Let $A$ and $B$ be two positive semidefinite symmetric matrices such that for all $x$ in the range of $B$, $x^{\top}Ax \leq x^{\top}Bx$. I am wondering if the following holds true: for all $\lambda > 0$ and for all $x$ in the range of $B$ $$ x^{\top}(B + \lambda I_d)^{-1}x \leq x^{\top}(A + \lambda I_d)^{-1}x. $$ Where $I_d$ denotes the identity matrix. Note that I am not assuming $A$ or $B$ to be invertible which is why we add $\lambda I_d$.
If $B$ is full rank the result is easier to demonstrate as "for all $x$ in the range of $B$, $x^{\top}Ax \leq x^{\top}Bx$" is equivalent to $A \leq B$ (in the partial order on the set of positive semidefinite symmetric matrices), and then proving that $A+ \lambda I_d \leq B +\lambda I_d$ implies $(B +\lambda I_d)^{-1} \leq (A + \lambda I_d)^{-1}$ is not too difficult (for example https://mathoverflow.net/questions/297542/the-statement-that-a-ge-b-implies-a-1-le-b-1-is-still-true-for-matri). However the proof does not generalise to the inequality I am trying to prove as the ordering is only considered on a subspace (here the range of $B$).
Let $t,c>0$ and $C=B+tP+c(I-P)$ where $P=BB^+$ denotes the orthogonal projection onto $\operatorname{range}(B)$. For any fixed $t>0$, note that $A\le C$ when $c$ is sufficiently large. To see this, take any $u\in\operatorname{range}(B)$ and $v\in\operatorname{range}(B)^\perp=\ker(B)$. Then \begin{align*} (u+v)^T(C-A)(u+v) &=(u^TBu+tu^Tu-u^TAu) - 2u^TAv + (cv^Tv - v^TAv)\\ &\ge t\|u\|^2 -2\|A\|\|u\|\|v\| + (c-\|A\|)\|v\|^2, \end{align*} which is nonnegative when $\|A\|^2 < t (c-\|A\|)$.

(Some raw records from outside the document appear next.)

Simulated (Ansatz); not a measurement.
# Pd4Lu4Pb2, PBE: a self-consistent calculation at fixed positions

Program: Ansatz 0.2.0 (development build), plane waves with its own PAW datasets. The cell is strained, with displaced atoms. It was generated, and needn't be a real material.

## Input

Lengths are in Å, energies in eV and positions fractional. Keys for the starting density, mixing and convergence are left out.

It follows that $P(B+tP+\lambda I)^{-1}P=P(C + \lambda I)^{-1}P\le P(A + \lambda I)^{-1}P$. Therefore $$ x^T(B+tP+\lambda I)^{-1}x\leq x^T(A + \lambda I)^{-1}x $$ for all $x\in\operatorname{range}(B)=\operatorname{range}(P)$. Let $t\to0^+$, the result follows.
Alternatively, by a change of orthonormal basis, you may assume that $B$ is a block-diagonal matrix in the form of $B_1\oplus0$, where $B_1>0$. If we partition $A$ as $\pmatrix{A_1&A_2\\ A_2^T&A_3}$ in a conforming manner, then the given condition means that $0\le A_1\le B_1$. Using Schur complement, we see that the first diagonal sub-block of $(A+\lambda I)^{-1}$ is $$ \left[(A_1+\lambda I)-A_2(A_3+\lambda I)^{-1}A_2^T\right]^{-1} \ge(A_1+\lambda I)^{-1} \ge(B_1+\lambda I)^{-1}. $$ Hence the result follows.